Leigh Page | |
---|---|
Born | October 13, 1884 New Jersey, USA |
Died | September 14, 1952 New Haven, Connecticut, USA |
(aged 67)
Nationality | United States |
Fields | Physicist |
Institutions | Yale University |
Alma mater | Yale University |
Doctoral advisor | Henry Andrews Bumstead[1] |
Doctoral students | John Stuart Foster |
Known for | Conformal Invariance |
Leigh Page (October 13, 1884, New Jersey – September 14, 1952, New Haven, Connecticut) developed the theory of conformal invariance originally suggested by Harry Bateman. Chairman of Mathematical Physics at the Sloane Physics Laboratory of Yale University for over three decades, he is the namesake of Yale’s prestigious Leigh Page Prize Lectures.[2]
Contents |
Leigh Page was born October 13, 1884 in South Orange, New Jersey[3] to Edward Day Page & Nina Lee. He came to the Sheffield Scientific School “Sheff” at Yale in 1909 as an assistant professor in drawing and graduate student under Henry Andrews Bumstead.[1] He switched to physics in 1912, was appointed assistant professor of physics in 1916, and professor of mathematical physics in 1922, where he remained until his death in 1952. Devoting most of his time to teaching, Page conducted research and wrote several textbooks,[4][5][6][7] which appeared in various editions, often with the assistance of colleague Norman I. Adams, Jr. In 1967 Yale University sponsored the first of his namesake Leigh Page Prize Lectures, an honor since bestowed on several Nobel laureates and other notable physicists.

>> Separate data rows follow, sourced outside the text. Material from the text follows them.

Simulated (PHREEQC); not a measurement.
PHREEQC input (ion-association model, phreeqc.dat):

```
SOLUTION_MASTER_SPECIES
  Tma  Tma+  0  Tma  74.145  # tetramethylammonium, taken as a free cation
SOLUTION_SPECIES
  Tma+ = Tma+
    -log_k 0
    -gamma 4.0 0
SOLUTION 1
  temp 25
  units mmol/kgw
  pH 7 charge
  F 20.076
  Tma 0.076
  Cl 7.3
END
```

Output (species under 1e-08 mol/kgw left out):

Page derived a complete electromagnetic theory, including Maxwell's equations, from only Coulomb's law and the Lorentz transformation.[8] His “emission theory” successfully explained blackbody radiation and other phenomena in electrodynamic terms,[9][10][11] but was eventually abandoned in favor of later theories of quantum mechanics.
Along with Norman I. Adams, Page established the relation between the “conformal transformation” and a constant relative acceleration.[12][13] This theory, known as “conformal relativity”, “conformal invariance”, or “conformal field theory”, is applied today as an invariance of gauge field theories for both electromagnetic and strong interactions. The symmetry of “conformal invariance” provides a valid approximation at very high energies or short distances when particle masses can safely be ignored.